Imagining Muslims in South Asia and the Diaspora
Secularism, Religion, Representations
Edited by Claire Chambers, Caroline Herbert
To Be Published March 31st 2014 by Routledge – 256 pages
This book provides the first book-length critical evaluation of representations of Muslims from South Asia and its diaspora. It provides an analysis of literary, cultural, media, and cinematic representations of South Asian Muslims during the last few decades, and especially since September 11th, 2001.
Contributors contextualize these depictions against the burgeoning post-9/11 artistic interest in Islam, and also against cultural responses to earlier crises on the subcontinent such as the Partition, the 1971 Indo-Pakistan war and secession of Bangladesh, the 1992 Ayodhya riots and 2002 Gujarat genocide and Kashmir. Chapters analyse fiction, short stories, memoir, poetry, and film, in English as well as Hindi, Urdu, Bengali, Arabic and French.
Offering a comparative approach, the book cover the current interest in ‘new Pakistani literature’, and substantial ongoing interest in cultural representations of Indian Muslim identities, and the study of other South Asian Muslims, including Kashmir, Bangladesh, and the diaspora. It explores connections between artists’ generic experimentalism and their interpretations of life as Muslims in South Asia and its diaspora.
Surveying a broad range of up-to-date writing and cultural production, this concise and critical analysis of representations of South Asian Muslims will be of interest to students and academics of a variety of subjects including Asian studies, literary studies, media, popular culture, women’s studies, contemporary politics, sociology, migration history, film studies, and cultural studies.
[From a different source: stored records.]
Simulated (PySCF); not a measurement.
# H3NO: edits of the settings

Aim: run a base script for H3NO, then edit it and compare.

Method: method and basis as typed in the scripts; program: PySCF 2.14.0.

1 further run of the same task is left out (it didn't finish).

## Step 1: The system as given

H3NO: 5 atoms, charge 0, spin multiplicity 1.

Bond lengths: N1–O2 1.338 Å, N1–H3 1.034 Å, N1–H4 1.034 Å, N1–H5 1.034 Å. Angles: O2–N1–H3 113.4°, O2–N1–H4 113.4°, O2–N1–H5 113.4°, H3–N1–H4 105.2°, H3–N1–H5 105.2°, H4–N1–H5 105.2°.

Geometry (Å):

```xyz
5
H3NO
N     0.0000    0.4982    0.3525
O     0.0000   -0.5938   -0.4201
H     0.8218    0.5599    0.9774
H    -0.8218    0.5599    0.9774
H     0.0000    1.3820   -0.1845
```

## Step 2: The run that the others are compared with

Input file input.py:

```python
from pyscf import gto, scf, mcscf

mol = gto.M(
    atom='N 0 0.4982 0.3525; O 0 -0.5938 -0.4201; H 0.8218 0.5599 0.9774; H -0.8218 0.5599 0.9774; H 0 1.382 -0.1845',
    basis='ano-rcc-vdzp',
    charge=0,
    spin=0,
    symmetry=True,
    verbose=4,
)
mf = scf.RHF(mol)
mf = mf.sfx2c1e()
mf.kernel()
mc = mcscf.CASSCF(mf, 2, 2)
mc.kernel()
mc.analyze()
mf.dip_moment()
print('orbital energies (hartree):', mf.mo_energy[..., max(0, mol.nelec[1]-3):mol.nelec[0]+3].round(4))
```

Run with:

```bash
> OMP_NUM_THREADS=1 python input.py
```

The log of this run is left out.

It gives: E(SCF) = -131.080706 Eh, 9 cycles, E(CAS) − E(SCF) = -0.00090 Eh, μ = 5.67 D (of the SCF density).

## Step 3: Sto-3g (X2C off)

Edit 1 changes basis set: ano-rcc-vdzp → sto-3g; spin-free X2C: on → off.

1. Introduction: Contexts and Texts, Claire Chambers and Caroline Herbert Part I Surveying the Field: Comparative Approaches 2. The Making of a Muslim, Tabish Khair 3. Representations of Young Muslims in Contemporary British South Asian Fiction, Anshuman A Mondal 4. Muslim Women Writers in a Comparative Frame: (Dis)continuities and Border Crossings, Lindsey Moore 5. Lost in Translation?: Pakistani and Anglo-American Post-9/11 Fiction, Rehana Ahmed Part II Syncretism, Muslim Cosmopolitanism and Secularism 6. Secular Poesis and Nadeem Aslam, Catherine Rashid 7. Images of Andalusia in Anglophone South Asian Literature, Muneeza Shamsie 8. Syncretic Pasts, Secular Futures: Music and Muslim Identity in South Asian Fiction, Caroline Herbert 9. Islam and Secularism in the Development of Postcolonial Bangladeshi Identity, Nazneen Ahmed 10. ‘A Shrine of Words’: The Politics and Poetics of Space in Agha Shahid Ali’s The Country Without a Post Office, Rachel Farebrother 11. Hamlet in Paradise: The Politics of Indecision in Mirza Waheed’s The Collaborator, Peter Morey Part III Currents within South Asian Islam 12. Enchanted Realms, Sceptical Perspectives: Salman Rushdie’s Recent Fiction, Madeline Clements 13. Tahmima Anam’s The Good Muslim and the Tablighi Jamaat, Claire Chambers 14. The Terrorist and the (Sufi) Musician: Debating Politics through Pleasure in South Asian Films on Music, Ananya Jahanara Kabir Part IV Representations, Stereotypes, Islamophobia 15. Saving Pakistan from Brown Men: Benazir Bhutto in Post-9/11 US Media, Cara Cilano 16. South Asian Muslims, Homosexuality, and Narratives of ‘Progress’, Shamira Meghani 18. Conclusion
Claire Chambers is a Senior Lecturer at Leeds Metropolitan University, where she teaches contemporary writing in English from South Asia, the Arab world and their diasporas. She has published a book entitled British Muslim Fictions (2011) and is working on a new book on literary representations of British Muslims.
Caroline Herbert is Senior Lecturer in Postcolonial Literatures at Leeds Metropolitan University where she teaches contemporary postcolonial literature, British Literature, and South Asian literature and film. She is an expert in South Asian culture, with a particular interest in discourses of secularism, Hindu nationalism, and globalization as they impact on the city.